The US House on Friday overwhelmingly rejected calls for an immediate troop withdrawal from Iraq, a vote engineered by Republicans that was intended to fail. Democrats derided the vote as a political stunt.

"Our troops have become the enemy. We need to change direction in Iraq," said Rep. John Murtha of Pennsylvania, a Democratic hawk whose call a day earlier for pulling out troops sparked a nasty, personal debate over the war.

US lawmakers reject immediate Iraq pullout
House Speaker Dennis Hastert holds a press conference with other House GOP members to summarize GOP efforts before Thanksgiving recess on Capitol Hill in Washington, Friday, Nov. 18, 2005. [AP]

The House voted 403-3 to reject a nonbinding resolution offered by the GOP calling for the military to pull out of Iraq.

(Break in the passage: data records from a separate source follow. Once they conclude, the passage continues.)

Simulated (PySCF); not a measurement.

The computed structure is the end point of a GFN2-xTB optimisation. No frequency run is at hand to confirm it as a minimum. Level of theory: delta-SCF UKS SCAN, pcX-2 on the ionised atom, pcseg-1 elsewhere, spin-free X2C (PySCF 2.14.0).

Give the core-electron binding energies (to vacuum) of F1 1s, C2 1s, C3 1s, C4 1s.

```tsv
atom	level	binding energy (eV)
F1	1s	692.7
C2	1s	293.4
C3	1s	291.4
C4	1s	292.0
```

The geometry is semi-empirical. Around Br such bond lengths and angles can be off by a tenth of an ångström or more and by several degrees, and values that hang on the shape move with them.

"We want to make sure that we support our troops that are fighting in Iraq and Afghanistan. We will not retreat," Speaker Dennis Hastert, R-Ill., said as the Republican leadership pushed the issue to a vote over the protest of Democrats.

Like most Democrats, Murtha voted against the measure. Murtha said it was not the thoughtful approach he said he had suggested to bring the troops safely home in six months.

It was the second time in less than a week that President Bush's Iraq policy stirred heated debate in Congress. On Tuesday, the Senate defeated a Democratic push for Bush to lay out a timetable for withdrawal. Instead, it adopted a statement that 2006 should be a year of significant transition in Iraq.

"Congress in strong, bipartisan fashion rejected the call to cut and run," press secretary Scott McClellan, traveling with Bush in Asia, said a statement. Earlier Friday, Bush had called an immediate troop withdrawal "a recipe for disaster."

Murtha, a Marine veteran decorated for combat service in Vietnam, issued his call for a troop withdrawal at a news conference on Thursday. In little more than 24 hours, Hastert and Republicans decided to put the question to the House.

Republicans hoped to place Democrats in an unappealing position — either supporting a withdrawal that critics said would be precipitous or opposing it and angering voters who want an end to the conflict. They also hoped the vote could restore GOP momentum on an issue — the war — that has seen plummeting public support in recent weeks.